Where "anonymous" users can securely communicate with servers (that can be validated - if the users actually care).
If you have a WiFi network secured using a naive shared key method, anyone with the shared key can decipher the access of the other users. This might be fine in your house, but not good in some public cafe.
Seems the way around this with current WiFi technology is to let every user use an account - username and password.
Apparently in this case even if users share the same username and password, using WPA2 or whatever (I can't be bothered to keep accurate tabs on below par crap ;) ) they can't decrypt each others sessions. Not sure if this is 100% true given the track record ;).

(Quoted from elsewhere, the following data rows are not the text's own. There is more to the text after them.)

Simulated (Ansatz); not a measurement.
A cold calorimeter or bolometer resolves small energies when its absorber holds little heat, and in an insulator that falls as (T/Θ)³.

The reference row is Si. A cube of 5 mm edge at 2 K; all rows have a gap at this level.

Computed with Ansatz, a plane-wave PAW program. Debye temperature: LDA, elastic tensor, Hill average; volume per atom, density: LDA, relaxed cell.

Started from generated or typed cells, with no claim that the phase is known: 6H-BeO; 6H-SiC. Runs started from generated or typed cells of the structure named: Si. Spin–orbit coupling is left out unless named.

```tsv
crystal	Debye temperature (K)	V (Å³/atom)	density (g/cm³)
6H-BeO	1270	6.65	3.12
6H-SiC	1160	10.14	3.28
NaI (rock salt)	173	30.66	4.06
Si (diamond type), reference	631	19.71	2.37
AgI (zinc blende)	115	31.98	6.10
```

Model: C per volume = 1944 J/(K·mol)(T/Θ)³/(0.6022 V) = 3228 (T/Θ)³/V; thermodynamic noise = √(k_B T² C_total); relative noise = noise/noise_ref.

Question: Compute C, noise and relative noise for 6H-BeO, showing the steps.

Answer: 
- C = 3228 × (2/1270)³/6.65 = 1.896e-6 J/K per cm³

Assuming it's true, it would be much easier if Windows (and other O/Ses) would default to a standard username and password AND also check the cert of the AP (and issue warnings if it looks dodgy). You should be allowed to log in using a particular user account, or be prompted if the AP rejects the default.
Then people like Starbucks/BK/etc could use certs for their WiFi networks, and customer can have reasonably secured comms at least between themselves and the AP.
The WiFi Alliance should have copied the SSL _concepts_ and got the help of decent security people, rather than coming up with crap year after year (for how many years?).
IBM announced something similar later: https://media.blackhat.com/bh-us-11/Arsenal/BH_US_11_Cross_Arsenal_Secure_Wireless_Slides.pdf [blackhat.com]
And I think there's some bunch going about trying to do it with limited success - seems some clients require specifying a client certificate even if none is required.
But overall not many seem that interested. I guess we have to wait for it to become a big enough problem?